Just off Trafalgar Square at the National Gallery, some detective work is in progress: analyzing masterpieces, their pigment and varnish, to get into the mind of the painter. With infrared cameras and X-rays, it's possible to see right through the cracks. The evidence is all here: if a painter preferred his Muse is a blond, not a brunette, or that a portrait of a man was painted over, and reused as a canvas for another painting.

What the painter has done was to paint this portrait, then turned the canvas through 90 degrees, and painted the genre scene on top. But you can see from the X-ray very clearly the image of this colour underneath. And the reason that registers on the X-ray is it contains an X-ray dent or X-ray opaque pigment called lead white. And lead white blocks the passage of X-rays to the film. And so that then registers as white on the photograph.

What if one of these Lennon brothers didn't want anybody to see this? Why is it important to discover this is behind that painting?

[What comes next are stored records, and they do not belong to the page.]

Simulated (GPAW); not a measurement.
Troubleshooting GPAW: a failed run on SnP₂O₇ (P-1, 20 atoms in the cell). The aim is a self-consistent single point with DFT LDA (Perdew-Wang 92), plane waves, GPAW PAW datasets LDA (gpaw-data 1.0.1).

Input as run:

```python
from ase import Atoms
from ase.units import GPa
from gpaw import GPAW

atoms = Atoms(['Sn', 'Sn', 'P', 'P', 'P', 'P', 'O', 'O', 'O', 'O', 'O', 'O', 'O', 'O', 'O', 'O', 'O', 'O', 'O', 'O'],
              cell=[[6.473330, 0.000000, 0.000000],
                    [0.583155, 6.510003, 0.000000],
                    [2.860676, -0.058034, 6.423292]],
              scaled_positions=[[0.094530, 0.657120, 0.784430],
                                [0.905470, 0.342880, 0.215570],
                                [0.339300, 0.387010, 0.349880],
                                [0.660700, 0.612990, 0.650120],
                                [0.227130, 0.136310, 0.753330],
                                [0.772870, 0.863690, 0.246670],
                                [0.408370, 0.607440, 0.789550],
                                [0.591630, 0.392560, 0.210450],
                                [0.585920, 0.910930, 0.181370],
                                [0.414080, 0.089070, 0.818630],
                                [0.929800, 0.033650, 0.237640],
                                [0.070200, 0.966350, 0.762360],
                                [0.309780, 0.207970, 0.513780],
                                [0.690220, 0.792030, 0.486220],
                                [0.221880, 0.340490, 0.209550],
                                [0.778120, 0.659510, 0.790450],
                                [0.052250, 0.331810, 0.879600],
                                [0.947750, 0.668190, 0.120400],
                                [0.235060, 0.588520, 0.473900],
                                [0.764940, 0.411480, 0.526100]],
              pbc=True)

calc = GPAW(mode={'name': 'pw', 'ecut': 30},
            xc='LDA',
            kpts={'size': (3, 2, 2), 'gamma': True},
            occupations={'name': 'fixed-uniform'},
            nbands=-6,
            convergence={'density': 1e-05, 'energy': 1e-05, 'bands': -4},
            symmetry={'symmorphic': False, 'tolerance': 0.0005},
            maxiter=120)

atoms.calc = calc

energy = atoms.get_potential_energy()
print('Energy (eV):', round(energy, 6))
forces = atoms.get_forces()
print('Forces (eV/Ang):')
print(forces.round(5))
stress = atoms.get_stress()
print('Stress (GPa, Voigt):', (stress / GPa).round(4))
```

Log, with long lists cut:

Well, I think it tells you something about the life of that artist, the way their attitudes to painting. And indeed it tells you something about, for instance, 17th century portraiture which we didn't know. So I think discovering more about pictures doesn't harm the reputation of painters at all.

The findings so far are in the National Gallery's new exhibition 'Fakes, Mistakes, and Discoveries.' The touch-ups, the copies, and the forgeries are all on show, even the ones the Gallery itself bought and discovered decades ago they were fake, like this faux Botticelli.

There was a great scandal about the acquisition of this picture. It was bought by a man called Charles Lock Eastlake, who was the keeper of the Gallery at the time. And it really pretty well ended his career at the time. But it was bought by the National Gallery as a painting by Botticelli in 1874, at the same time as this picture of 'Venus and Mars' was bought.

Did the Gallery pay the same amount for each painting or…?

Unfortunately, in the 19th century we paid more for that one, which is interestingly, though, 600 pounds more.

You have the power to change the perception of a painting.

Yes, that's true. And there's a great deal of pleasure in that to be able to say what is correct, one hopes, what is correct about a picture, and to inform people about paintings that they love.

Science can help us understand the evolution of art. So if a picture paints a thousand words, perhaps by unpicking the process, we can learn the whole story.

Ayesha Durgahee, cnn, at the National Gallery in London.